ISPs in the crosshairs under new broadband monitoring program

The competition watchdog presses play on its plan to monitor the country’s broadband speeds thanks to fresh funding by the Government
ACCC chairperson Rod Sims

ACCC chairperson Rod Sims

Australian internet service providers (ISPs) are set to come under increased scrutiny, with the competition watchdog finally pushing play on its plan to monitor the country’s broadband speeds, following an injection of funding by the Federal Government.

The Australian Competition and Consumer Commission (ACCC) announced on 7 April that the Government will provide funding for a new broadband performance monitoring program aimed at providing consumers with accurate and independent information about broadband speeds.

According to the regulator, the program is expected to cost around $7 million to deliver over four years.

The program will use hardware-based devices to perform remote testing of around 4,000 households in a bid to determine typical speeds on fixed-line National Broadband Network services at various times during the day.

Most of the households to be included in the program will be connected to the NBN, and this will form the basis of ACCC reporting on retail broadband plans.

Meanwhile, a small number of households that are connected to alternative, nbn-like networks and legacy networks will also be recruited to for the program to also provide a broader view of the state of broadband performance around the country.

The ACCC said that it is aimed at providing Australians with the information required to make “efficient decisions” in a market where consumers spend over $4 billion per year on broadband services of fixed broadband service.

“This program will see the ACCC test and report on the typical speed and performance of broadband plans provided over the NBN," ACCC chairman, Rod Sims, said.
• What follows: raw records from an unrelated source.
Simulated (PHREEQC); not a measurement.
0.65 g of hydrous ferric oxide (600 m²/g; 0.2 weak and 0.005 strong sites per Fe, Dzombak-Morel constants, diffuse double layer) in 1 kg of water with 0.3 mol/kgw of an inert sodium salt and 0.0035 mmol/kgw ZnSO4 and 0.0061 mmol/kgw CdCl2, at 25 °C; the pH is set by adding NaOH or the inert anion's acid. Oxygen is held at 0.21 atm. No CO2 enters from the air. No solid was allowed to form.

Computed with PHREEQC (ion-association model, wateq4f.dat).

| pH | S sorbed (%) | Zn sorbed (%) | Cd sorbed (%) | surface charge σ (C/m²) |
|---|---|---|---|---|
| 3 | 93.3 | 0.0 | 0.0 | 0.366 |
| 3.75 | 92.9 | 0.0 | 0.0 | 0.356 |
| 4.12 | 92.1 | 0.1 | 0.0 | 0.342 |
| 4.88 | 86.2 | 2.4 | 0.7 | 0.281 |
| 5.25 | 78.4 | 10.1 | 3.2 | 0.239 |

"This information will assist consumers in comparing and shopping around, and checking that they receive what they are paying for.

"The program will also allow the ACCC to determine if issues are being caused by the performance of the NBN, or by internet service providers (ISPs) not buying sufficient capacity. It will also provide ISPs with independent performance information from which to draw when making speed claims,” he said.

The ACCC said it will publish information about the speed at which services typically operate, and other metrics relevant to measuring broadband performance and applications consumers commonly use.

“The ACCC will begin publishing data later this year as a large number of consumers move to the NBN,” Sims said.

According to Sims, the expected improved transparency of broadband speeds will help consumers to exercise choice as next generation services are rolled out, including on the NBN.

The ACCC has recently provided guidance to industry in relation to industry practices when making broadband speed claims to consumers.

“The ACCC’s program will encourage ISPs to compete for business and tailor their products to meet the needs of their customers. It will also provide better consumer information – all of which is currently lacking in the Australian broadband market,” Sims said.

After appointing a qualified testing provider, the ACCC will commence the program in May 2017, and will provide comparative information for consumers during the second half of the year.

The move comes almost two years after the regulator completed a pilot broadband performance monitoring and reporting program, publishing a report on the trial in 2015.

This followed the release of a consultation paper in 2013 inviting comment on the proposed program, and the subsequent release of a position paper in 2014 outlining the proposed program specifications in the event that the ACCC decides to proceed with the program.

The program complements steps the regulator is taking to encourage ISPs to improve their marketing and business practices.

In February, the Commission published principles to help ensure internet service providers’ claims about broadband speeds aren’t misleading under the Australian Consumer Law, and expects to publish a best practice guide on broadband speeds advertising in due course.